You can again, confirm and submit this observation if you like, if you want to share it. And then if you’re done with it you can restart the recording, and now, since we’re running on the device, we can actually switch to the real time mode. And then as soon as a bird is heard it would get instant detection, because the model is running in real time, it’s constantly analyzing the audio feed. And even if other birds are turning in Like this Black Redstart, which is also coming in through this .

You can see if there’s multiple birds vocalizing at the same time, you do have a chance of actually getting detection for both of them. There is is another common bird species And yeah, so that you can see the vocalizations in the spectrogram you can see the detection after a while you may get a good feel for which bird is which and then this helps you learn a bit more and then identify those species.
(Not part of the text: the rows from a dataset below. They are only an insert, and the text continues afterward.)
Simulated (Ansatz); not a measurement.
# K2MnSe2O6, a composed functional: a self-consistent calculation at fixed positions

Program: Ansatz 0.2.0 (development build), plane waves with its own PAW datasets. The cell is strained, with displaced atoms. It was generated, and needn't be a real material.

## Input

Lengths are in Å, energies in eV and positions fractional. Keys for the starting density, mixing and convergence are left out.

[Leo] Wow! That just blows my mind. I cannot wait for that version of the app. So again, you’re not talking about the iOS version, that’s gonna come out in the next few months, you’re talking about something further down the line.

[Stefan] Right.

[Leo] What is the timetable for that?

[Stefan] Well, I’m not really sure. So again, the same issue, it’s been developed for Android, but we really want to do it multi-platform from the beginning. So we don’t want to end up with having just one version and then having that to a different platform. So there’s a lot of new techniques that we have to explore and kind of see if we can develop this for both platforms at the same time. And I think, so it is working, but we need people that are helping us out and internally we’re discussing how we going to proceed with this project.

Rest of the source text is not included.